Sri Chappalli Vishweshwara Sastri Explains the Qualifications for a Mantra

This article is part 1 of 4 in the series Chappalli Vishweshwara Sastri

As lecturer of Sanskrit Literature at the Central College, Sri Chappalli Visweshwara Sastri earned the gratitude and respect of numerous students. His recitation of poetry didn’t have the sweetness of music because he didn’t have a melodious voice. But the style of his expository commentary was illuminative. He would split each word, explain its origin using examples and then drive home the intent and the feeling of the poet thereby. There’s no greater help to the student than this.

Sri Chappalli Visweshwara Sastri was deeply traditional and large-hearted. Every year, he used to celebrate the Rama Navami (literally, the Birthday of Sri Rama) in his home. Even on other occasions, he would celebrate special Pujas and Parayanas. I once asked:

Me: “You’re a Vidwan. But you appoint other Purohitas when you conduct Shraddha and other rituals at your home. Why is this?”

V: “A Purohita is an essential organ of any Karma (in the sense of ritual). If any ritual is conducted even in the home of a Purohita who is qualified to chant mantras, such a Purohita must essentially appoint another Purohita. This is laid down by our Sastras.”

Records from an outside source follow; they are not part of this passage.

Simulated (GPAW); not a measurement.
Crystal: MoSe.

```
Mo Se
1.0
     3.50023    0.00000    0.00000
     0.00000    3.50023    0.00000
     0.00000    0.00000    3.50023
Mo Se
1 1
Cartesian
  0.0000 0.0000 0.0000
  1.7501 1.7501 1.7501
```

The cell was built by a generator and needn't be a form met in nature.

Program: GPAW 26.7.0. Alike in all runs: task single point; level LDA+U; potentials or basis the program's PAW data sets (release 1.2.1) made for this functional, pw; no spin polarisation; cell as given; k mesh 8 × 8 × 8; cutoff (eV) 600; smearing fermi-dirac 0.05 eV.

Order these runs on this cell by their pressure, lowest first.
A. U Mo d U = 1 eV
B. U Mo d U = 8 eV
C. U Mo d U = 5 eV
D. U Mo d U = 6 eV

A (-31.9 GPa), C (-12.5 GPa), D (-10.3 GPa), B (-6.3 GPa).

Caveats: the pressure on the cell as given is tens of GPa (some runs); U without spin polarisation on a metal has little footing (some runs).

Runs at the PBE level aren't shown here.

The Assembly of Chamarajpet Vidwans

It was routine for numerous Vidwans to frequent Sri Chappalli Visweshwara Sastri’s home. Prominent among these were Hoskote Venkatarama Sastri, Narasimha Sastri, Motaganahalli Ramasesha Sastri, Tirumalacharya, Hariyacharya, Garani Krishnacharya, Muttoor Narahari Sastri, and Venkataramanayya from Channarayapattana. And even among them, Motaganahalli Shankara Sastri had the maximum indulgence of Sri Chappalli Visweshwara Sastri.   

Sri Chappalli Visweshwara Sastri would sit in his verandah in the evening. The Pandits would presently arrive. Some topic related to Grammar, Alankara (poetics) or commentary would come up for discussion. Sri Shankara Sastri would present a poem that he had composed. Everyone would chat in an atmosphere of great mirth.

Conference at Tiruvadi

In 1911, a conference of Vidwans took place in Tiruvadi (Tamil Nadu). The conference had gathered to discuss the reforms required to be made in several traditions and rules governing the Hindu society. Sri Chappalli Visweshwara Sastri was also in attendance. After he returned from the conference, I did my customary Namaskaram to him as soon as he got down from the train. He was in a happy mood. After exchanging pleasantries, I asked him about the conference. This was how he responded.

V: “Truly eminent scholars were present in the Conference. Professor Malur Rangacharya, Professor Kuppuswami Sastri, Professor Sundararama Aiyer, two High Court judges, some lawyers…they were all in the Conference. All of these worldly scholars [Translator’s Note: in this case, the term “worldly” is used to distinguish a traditional “Vaidika” or Vedic scholar who does not take up a money-earning profession] know Sanskrit as much as we Vedic scholars do. They are also learned in the Sastra texts to the same extent as us. Thus, not only are they aware of our Sastras, they also have a keen knowledge of the ways of the world. This knowledge is unavailable to Vaidikas like me. You talk about the census in contemporary terms? Population, right? Population of the people of different religions, right? What do we know about these matters? Today, numerous scientific miracles are taking place. Those worldly scholars are aware of these miracles. Thus, when we look at it from the perspective of traditional scholarship, those worldly scholars aren’t inferior to us in any manner. In fact, they’re superior to us to a degree. And then there’s the matter of commitment towards and faith in Dharma. Even in this case, it will be dishonest to claim that our commitment is greater than theirs. Indeed, who can honestly say that people like Sri Rangacharya and Sundararama Aiyer have shortcomings in their commitment towards Dharma and compassion towards the world?”

Me: “In which case, did the Vaidika scholars accept their decisions?”

V: “The topics that came up for discussion there are endorsable from the perspective of both the Sastras and the intellect.”

Me: “In which case, you are surely in agreement?”

V: “Some matters are not applicable to me. At my age, is it appropriate for me to marry a widow or even have a second marriage? Some deeply personal matters like these do not touch me. But in general, all of us have agreed to the intent and the decisions taken in that conference. Indeed, any wise person should accept them!”

This then was the humility and broad-mindedness of Sri Chappalli Visweshwara Sastri’s mental outlook.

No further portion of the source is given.